I agree with all of this. Leetcode questions are fine as long as they aren't actually difficult maths puzzles or brain teasers. We also used atoi/itoa loads and it was pretty much the perfect difficulty.
Though I still do start with a short fizzbuzz-level question because you would be surprised how many people fail that and it makes it way less awkward if you start with atoi and they can't write a loop.
If they fail fizzbuzz I generally just turn the interview into a chat or give them easy questions to practice, rather than say "yeah no thanks", because I feel like the latter is a bit mean, and everyone can benefit from interview practice.
> If they fail fizzbuzz I generally just turn the interview into a chat or give them easy questions to practice, rather than say "yeah no thanks", because I feel like the latter is a bit mean, and everyone can benefit from interview practice.
It’s kind to politely ramp the interview down in that case but I’ve learned to then cut off any later interviews. It’s a waste of the company’s time and the candidate’s too.
If we were going to have lunch the recruiter takes them to lunch anyway, unless the (now former) candidate doesn’t want to.

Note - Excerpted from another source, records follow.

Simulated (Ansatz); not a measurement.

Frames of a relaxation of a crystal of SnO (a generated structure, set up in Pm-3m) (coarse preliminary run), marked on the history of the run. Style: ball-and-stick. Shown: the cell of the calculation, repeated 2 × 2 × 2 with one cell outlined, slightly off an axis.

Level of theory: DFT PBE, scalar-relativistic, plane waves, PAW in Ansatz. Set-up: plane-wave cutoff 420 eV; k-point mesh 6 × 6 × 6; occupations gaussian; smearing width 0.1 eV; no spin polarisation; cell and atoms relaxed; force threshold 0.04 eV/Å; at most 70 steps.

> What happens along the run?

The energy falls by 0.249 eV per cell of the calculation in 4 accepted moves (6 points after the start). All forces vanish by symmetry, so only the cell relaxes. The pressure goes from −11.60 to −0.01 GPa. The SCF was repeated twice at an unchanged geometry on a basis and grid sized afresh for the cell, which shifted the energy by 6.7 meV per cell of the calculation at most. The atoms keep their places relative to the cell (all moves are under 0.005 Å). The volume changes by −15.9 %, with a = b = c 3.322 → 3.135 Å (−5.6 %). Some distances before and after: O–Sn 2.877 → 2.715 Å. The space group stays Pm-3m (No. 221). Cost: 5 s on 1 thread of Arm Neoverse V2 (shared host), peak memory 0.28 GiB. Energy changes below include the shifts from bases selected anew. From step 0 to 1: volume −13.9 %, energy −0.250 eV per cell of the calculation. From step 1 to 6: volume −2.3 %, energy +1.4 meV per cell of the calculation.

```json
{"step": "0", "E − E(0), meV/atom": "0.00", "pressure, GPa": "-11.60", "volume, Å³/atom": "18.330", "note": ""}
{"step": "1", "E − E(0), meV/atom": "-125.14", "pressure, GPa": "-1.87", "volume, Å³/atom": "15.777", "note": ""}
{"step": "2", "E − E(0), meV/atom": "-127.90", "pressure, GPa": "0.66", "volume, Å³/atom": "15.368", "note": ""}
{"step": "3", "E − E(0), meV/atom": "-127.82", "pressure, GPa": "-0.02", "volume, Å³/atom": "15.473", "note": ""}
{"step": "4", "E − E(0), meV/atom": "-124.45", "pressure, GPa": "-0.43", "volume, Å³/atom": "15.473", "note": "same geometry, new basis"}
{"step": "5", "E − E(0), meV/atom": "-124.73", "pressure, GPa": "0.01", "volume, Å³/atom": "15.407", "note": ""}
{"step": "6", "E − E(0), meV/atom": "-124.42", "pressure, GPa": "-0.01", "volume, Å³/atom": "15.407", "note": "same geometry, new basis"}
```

Do you mean the C function atoi() to convert a string to number? If yes, I also used the same technical interview question for year. It is a nice "fractally complex" (many levels of depth) question. Everyone can understand it in 10 seconds, but you can really show your experience when you get into the edge cases and unit tests. Plus, if the candidate is a bit junior, you can push their boundaries by asking about different edge case and watch how they react. Similarly: I had a teammate for a few years that asked people to program a very simple linked list class. He was shocked how many mid-level devs couldn't do it. As I recall, he never sent me a bad candidate, so it was good enough for us.
Though I still do start with a short fizzbuzz-level question because you would be surprised how many people fail that and it makes it way less awkward if you start with atoi and they can't write a loop.
If they fail fizzbuzz I generally just turn the interview into a chat or give them easy questions to practice, rather than say "yeah no thanks", because I feel like the latter is a bit mean, and everyone can benefit from interview practice.